From agriculture, expanded urbanisation and industrialisation, humans have been having an impact on the land for thousands of years. The creation of cities and towns, areas devoted to agriculture, transportation, logging, mining and energy extraction, and the modification of natural systems, present some of the forms of human alterations on the planet, which are hard to ignore, especially in recent times.
Quarry Bank, a key site where the industrial revolution began, is a good example of significant changes in the land and environment brought about by the industrial revolution. Developments and advancements in manufacturing, trade, agriculture, transport, and many other areas have been made possible, but not without the exploitation of resources, growing pressure on the land and of course increase of fossil fuels and air, water pollution.

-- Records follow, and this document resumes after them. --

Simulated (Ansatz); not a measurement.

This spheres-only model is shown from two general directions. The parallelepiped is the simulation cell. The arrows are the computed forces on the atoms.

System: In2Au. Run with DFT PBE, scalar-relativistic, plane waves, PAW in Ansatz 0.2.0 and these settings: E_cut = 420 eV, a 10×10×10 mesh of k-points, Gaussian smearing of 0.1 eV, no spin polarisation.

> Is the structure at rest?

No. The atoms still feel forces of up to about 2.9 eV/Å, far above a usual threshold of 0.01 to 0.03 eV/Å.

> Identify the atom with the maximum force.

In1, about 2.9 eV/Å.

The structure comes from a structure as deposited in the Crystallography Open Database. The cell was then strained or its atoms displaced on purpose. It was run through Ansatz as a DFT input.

In the current era and as we continue to deplete natural resources, but at the same time experience the effects of climate change and extreme environmental conditions – with many areas affected by flooding, drought, wildfires to mention a few, what does this mean for the future of our land, food production, wellbeing, access to green space, and species survival?
On one hand, there is important work taking place that could help us achieve much needed systemic change – Quarry Bank is an example of National Trust’s strategy to change land use, restore degraded landscapes, and work with farm tenants to deliver nature-friendly farming – but there is an urgent need for more collective action.
In this panel discussion, part of the Unintended Consequences programme, we are bringing together experts in art and environmental research, ecological planning, sustainability and restoration to explore work, research and ideas around land regeneration, farming and biodiversity, and how art research contributes to these conversations.
The event will be free and will include free access to the Unintended Consequences: Gathering Downstream exhibition.
With Prof John Handley, Professor Emeritus of Planning and Environmental Management, University of Manchester; Maya Marshak, artist, researcher and resident artist, Politics of Food programme, Delfina Foundation; Dr Jen Southern, artist, researcher and Associate Director at the Centre for Mobilities Research, Lancaster University; Dr Joanne Tippett, Senior Lecturer in Spatial Planning in the School of Environment and Development at the University of Manchester.
Moderated by Irini Papadimitriou, Creative Director, FutureEverything.